Saab logo22 Jun 2001

IF you are a little confused about exactly what Saab is offering in its present performance-car line-up, join the crowd.

Today, the Swedish importer is offering quite an array of sporty variants, from the thundering Viggen to the entry level 9-3 TS from the limited edition Monte Carlo models (actually discontinued) to the latest incarnation of the renowned Saab Aero badge, covering both 9-5 and 9-3 models.

The confusing thing is, where there was once just one Saab Aero model, there are now five - three based on the 9-3 and two on the 9-5. And there are two engines: A 158kW 2.0-litre in 9-3 models and the 169kW 2.3-litre Viggen powerplant in the 9-5.

Undoubtedly the most impressive in the latest Aero range is the 9-5. Where Saab has been struggling (with the Viggen) to make the front-wheel drive 9-3 chassis contain and control the torque produced by a full-blown 2.3 turbo, the 9-5 has little trouble.

Known as a very competent, supple performer since its introduction in 1997, the 9-5 sports a nicely balanced front- drive chassis that benefits from a few extra years' design expertise when compared to the ageing 9-3.

And in the worked-over form in which it appears in the 9-5 Aero, it contributes significantly to the making of an extremely competent, entirely pleasant executive express.

A performance version of the 9-5 has been a long time coming and the final arrival of the tricked-up, screwed down and wound up Saab could be seen as something an anti-climax - from a visual perspective at least.

Like all other variants of the big Saab, the Aero fails to clearly identify itself. Only the hunkered-down suspension and bigger (than all other 9-5s expect the top of the line Griffin) wheels provide any clue that what you are looking at is the fastest Saab this side of a Viggen coupe.

The story inside is much the same with only a special leather- trim steering wheel, ventilated front seats (also in Griffin), a power sunroof and a turbo boost gauge distinguishing it from the rest.

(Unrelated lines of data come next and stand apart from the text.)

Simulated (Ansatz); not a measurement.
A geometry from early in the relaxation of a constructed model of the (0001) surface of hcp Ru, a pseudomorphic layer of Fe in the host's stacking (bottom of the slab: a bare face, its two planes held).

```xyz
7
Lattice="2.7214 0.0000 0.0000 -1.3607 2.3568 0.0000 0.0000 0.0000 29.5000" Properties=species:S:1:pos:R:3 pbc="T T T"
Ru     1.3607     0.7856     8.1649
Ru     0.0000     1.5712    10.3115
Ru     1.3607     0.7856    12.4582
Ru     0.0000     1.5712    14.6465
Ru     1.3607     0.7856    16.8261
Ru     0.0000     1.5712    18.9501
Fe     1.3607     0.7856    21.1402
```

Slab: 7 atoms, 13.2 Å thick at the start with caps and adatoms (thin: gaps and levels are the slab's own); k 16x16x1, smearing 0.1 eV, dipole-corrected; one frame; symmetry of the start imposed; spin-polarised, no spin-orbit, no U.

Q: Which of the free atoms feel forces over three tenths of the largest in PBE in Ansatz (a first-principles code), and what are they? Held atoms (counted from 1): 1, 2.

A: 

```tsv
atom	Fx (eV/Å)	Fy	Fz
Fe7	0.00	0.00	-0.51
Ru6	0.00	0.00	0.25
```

A closer look will reveal there's a new, automatic dimming rear view mirror, a chunky, leather-topped shift knob for the manual transmission and a button for the traction control system. Gear from the SE model includes leather seats with power adjustment in the front (plus driver's memory), wood grain instrument panel and centre console, dual-zone climate control air-conditioning (with glovebox cooler), trip computer and usual 9-5 touches like the twin sun visors, central ignition key and night panel instrumentation to minimise driver distraction after dark.

Otherwise it is the same, passenger-friendly astrosphere found in any 9-5, from the base 2.0-litre model upwards, with plenty of stretching space front and rear and a conservative but distinctive presentation augmented by fine attention to detail.

And the special gear that qualifies it for the small and barely noticeable Aero badge on the flanks just ahead of the front doors?

Obviously, the chief motivating force is the full-blown 2.3-litre engine - the latest, low-friction Saab powerplant with a 350Nm mountain of torque and a solid 169kW. What is particularly interesting - and this is an ongoing phenomenon from the Swedish car-maker - is the engine speed at which the torque is produced.

If you think 1900rpm is an impressively low speed from which to produce maximum twisting power, then you will be impressed with the 9-5 Aero because this is exactly what it does. And it holds that 350Nm through to 4000rpm.

It does even better than that if asked. In manual transmission cars as much as 370Nm is available as an over-boost, 20-second surge of power if the driver tromps on the accelerator.

The innards of the turbo engine have been treated to some attention, basically aimed at strengthening the more stress-prone areas like pistons and connecting rods. Emissions are attended to by not one, but two catalytic converters that help allow the car to undercut by huge margins even the most stringent worldwide requirements.

The chassis work involves lowering the suspension by 10mm and slotting in larger anti-roll bars, heavier springs and shock absorbers. Grip is attended to by 225/45 Michelin Pilot tyres strapped to 17-inch alloy rims.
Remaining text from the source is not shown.